• _db
    3.6k
    Generally, Western philosophy has assumed that living the good life was possible. Aristotle's virtue ethics, Stoicism's virtuous man, Epicureanism's happy man, Kant's dutiful man, Bentham and Mill's "greatest good for the greatest number", Peirce's "brotherhood of love", the various social contract theories, and in general the overall affirmation of life. To these theories, although life may be filled with hardship, it's nevertheless good because good can be done while alive

    But is this the case? Can we actually live a moral life? Is the Good Life even attainable?

    One lesser-known contemporary philosopher who thinks this is not the case is the Argentine philosopher Julio Cabrera. Pulling from Heideggerean ontology, as well as the works of Schopenhauer, Nietzsche (very much so the previous two), Levinas, and several others, Cabrera published a book in which he describes what he calls "negative ethics".

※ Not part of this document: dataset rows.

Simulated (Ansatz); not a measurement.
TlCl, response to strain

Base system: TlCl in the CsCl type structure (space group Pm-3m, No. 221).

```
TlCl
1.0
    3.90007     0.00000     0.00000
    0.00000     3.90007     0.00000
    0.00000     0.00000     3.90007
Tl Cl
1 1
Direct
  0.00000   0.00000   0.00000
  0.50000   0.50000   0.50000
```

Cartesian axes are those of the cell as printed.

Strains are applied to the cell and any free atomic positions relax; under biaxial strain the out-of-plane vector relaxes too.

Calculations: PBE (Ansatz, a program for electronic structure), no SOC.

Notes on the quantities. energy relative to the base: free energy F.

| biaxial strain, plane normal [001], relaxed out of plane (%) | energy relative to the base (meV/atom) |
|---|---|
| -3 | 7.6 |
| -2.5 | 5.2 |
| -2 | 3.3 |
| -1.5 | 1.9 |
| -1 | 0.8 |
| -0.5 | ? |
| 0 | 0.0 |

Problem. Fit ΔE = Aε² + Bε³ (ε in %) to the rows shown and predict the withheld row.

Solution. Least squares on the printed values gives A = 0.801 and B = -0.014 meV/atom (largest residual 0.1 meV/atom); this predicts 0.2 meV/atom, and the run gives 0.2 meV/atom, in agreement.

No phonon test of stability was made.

    If Nietzsche asked what would happen if we abandoned ethics, Cabrera asks what would happen if we fully embraced ethics?

    Negative ethics stands in opposition to what he calls "affirmative ethics", of the kind mentioned before. Whereas affirmative ethics asks "how should we live?", negative ethics asks "should we live?". Thus, affirmative ethics are second-order ethics.

    Cabrera, as might be expected, thinks that to live is inherently problematic. Although he recognizes and agrees with much of the general pessimism and nihilism of his predecessor inspirations (he spends an entire section praising Schopenhauer), he argues that this is not the sole, not even the primary, reason for adopting the stance that life is problematic.

    For Cabrera, there is one overarching concept in ethics, including affirmative ethics, what Cabrera calls the Fundamental Ethical Articulation (FEA): the respect for other's autonomy and the non-manipulation and non-harm of others.

    The issue with affirmative ethics, as Cabrera sees it, is that it generally accepts the FEA but nevertheless ignores it by trying to compromise. Affirmative ethics is largely the act of compromise, and Cabrera criticizes it for not considering why it has to compromise in the first place. Why is it that morality has to compromise? Why is it that we have to compromise on when an abortion is acceptable? Why is it that we have to compromise on our policy towards the environment? Why is that we have to compromise by killing each other in war? Why is it that moral agents have to make unsettling moral choices, such as in the theoretical Trolley problem or the real-life scenario of M.A.D?

    Affirmative morality must do this because it takes life as a good thing.

    But Cabrera argues that this is misguided and quite unethical. The reason we have to make all these compromises and difficult decisions is because life itself is unable to accommodate the ethical. Moral agents are morally disqualified. Every action we do has some impact on other people, either indirectly or directly. The FEA requires us to put others before ourselves, and being creatures who irrationally continue to live, we are unable to fulfill the FEA. Life itself in all its glory, horror, and drama cannot even come close to fulfilling the FEA. It is structurally insufficient.

    In this sense, Cabrera is similar to Levinas in that they both feel our ethical obligations are to other people first and foremost. Levinas even goes on to argue that this ethical obligation is a kind of "persecution" - but it's nevertheless an obligation we must fulfill.

    From this, it's pretty obvious that Cabrera is against birth. Although taking inspiration from him, Cabrera criticizes Camus for believing that the only important philosophical question was suicide, when in reality it is both suicide and the decision to make another conscious moral agent.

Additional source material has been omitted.